In my last post, I described several common data-loss scenarios and took people to task for what I feel is a very unbalanced view of the problem space. It would be entirely fair for someone to say that it would be even more constructive for me to explain some ways to avoid those problems, so here goes.
One of the most popular approaches to ensuring data protection is immutable and/or append-only files, using ideas that often go back to Seltzer et al’s log structured filesystem paper in 1993. One key justification for that seminal project was the observation that operating-system buffer/page caches absorb most reads, so the access pattern as it hits the filesystem is write-dominated and that’s the case for which the filesystem should be optimized. We’ll get back to that point in a moment. In such a log-oriented approach, writes are handled as simple appends to the latest in a series of logs. Usually, the size of a single log file is capped, and when one log file fills up another is started. When there are enough log files, old ones are combined or retired based on whether they contain updates that are still considered relevant – a process called compaction in several current projects, but also known by other names in other contexts. Reads are handled by searching through the accumulated logs for updates which overlap with what the user requested. Done naively, this could take linear time relative to the number of log entries present, so in practice the read path is often heavily optimized using Bloom filters and other techniques so it can actually be quite efficient. This leads me to a couple of tangential observations about how such solutions are neither as novel nor as complete as some of their more strident champions would have you believe.
- The general outline described above is pretty much exactly what Steven LeBrun and I came up with in 2003/2004, to handle “timeline” data in Revivio’s continuous data protection system. This predates the publication of details about Dynamo in 2007, and therefore all of Dynamo’s currently-popular descendants as well.
- Some people seem to act as though immutable files are always and everywhere superior to update-in-place solutions (including soft updates or COW), apparently unaware that they’re just making the complexity of update-in-place Somebody Else’s Problem. When you’re creating and deleting all those immutable files within a finite pool of mutable disk blocks, somebody else – i.e. the filesystem – has to handle all of the space reclamation/reuse issues for you, and they do so with update-in-place.
Despite those caveats, the log-oriented approach can be totally awesome and designers should generally consider it first especially when lookups are by a single key in a flat namespace. You could theoretically handle multiple keys by creating separate sets of Bloom filters etc. for each key, but that can quickly become unwieldy. It also makes writes less efficient, and – as noted previously – write efficiency is one of the key justifications for this approach in the first place. At some point, or for some situations, a different solution might be called for.

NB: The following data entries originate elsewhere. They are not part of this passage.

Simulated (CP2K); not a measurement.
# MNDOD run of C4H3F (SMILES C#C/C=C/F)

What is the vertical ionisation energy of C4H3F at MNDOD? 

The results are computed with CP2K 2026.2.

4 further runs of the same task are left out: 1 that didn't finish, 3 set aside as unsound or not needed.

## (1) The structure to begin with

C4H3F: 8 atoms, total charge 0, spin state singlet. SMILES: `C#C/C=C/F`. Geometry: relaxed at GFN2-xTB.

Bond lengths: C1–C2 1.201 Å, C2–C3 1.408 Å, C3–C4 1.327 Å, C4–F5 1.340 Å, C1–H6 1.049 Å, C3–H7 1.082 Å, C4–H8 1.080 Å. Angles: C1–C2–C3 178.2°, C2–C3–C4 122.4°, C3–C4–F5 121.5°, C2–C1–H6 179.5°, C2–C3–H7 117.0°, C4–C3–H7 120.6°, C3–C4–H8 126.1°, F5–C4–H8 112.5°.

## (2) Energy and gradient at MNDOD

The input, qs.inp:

The other common approach to data protection is copy on write or COW (as represented by WAFL, ZFS, or btrfs) or its close cousin soft updates. In these approaches, blocks are updated in place, but with very careful attention paid to where and/or when individual block updates actually hit disk. Most commonly, all blocks are either explicitly or implicitly related as parts of a tree. Updates occur from leaves to root, copying old blocks into newly allocated space and then modifying the new copies. Ultimately all of this new space is spliced into the filesystem with an atomic update at the root – the superblock in a filesystem. It’s contention either at the root or on the way up to it that accounts for much of the complexity in such systems, and for many of the differences between them. The soft-update approach diverges from this model by doing more updates in place instead of into newly allocated space, avoiding the issue of contention at the root but requiring even more careful attention to write ordering. Here are a few more notes.
- When writes are into newly allocated space, and the allocator generally allocates seqential blocks, the at-disk access pattern can be strongly sequential just as with the more explicitly log-oriented approach.
- The COW approach lends itself to very efficient snapshots, because each successive version of the superblock (or equivalent) represents a whole state of the filesystem at some point in time. Garbage collection becomes quite complicated as a result, but the complexity seems well worth it.
- There’s a very important optimization that can be made sometimes when a write is wholly contained within a single already-allocated block. In this case, that one block can simply be updated in place and you can skip a lot of the toward-the-root rigamarole. I should apply this technique to VoldFS. Unfortunately, it doesn’t apply if you have to update mtime or if you’re at a level where “torn writes” (something I forgot to mention in my “how to lose data” post) are a concern.
It’s worth noting also that, especially in a distributed environment, these approaches can be combined. For example, VoldFS itself uses a COW approach but most of the actual or candidate data stores from which it allocates its blocks are themselves more log-oriented. As always it’s horses for courses, and different systems – or even different parts of the same system – might be best served by different approaches. That’s why I thought it was worth describing multiple alternatives and the tradeoffs between them.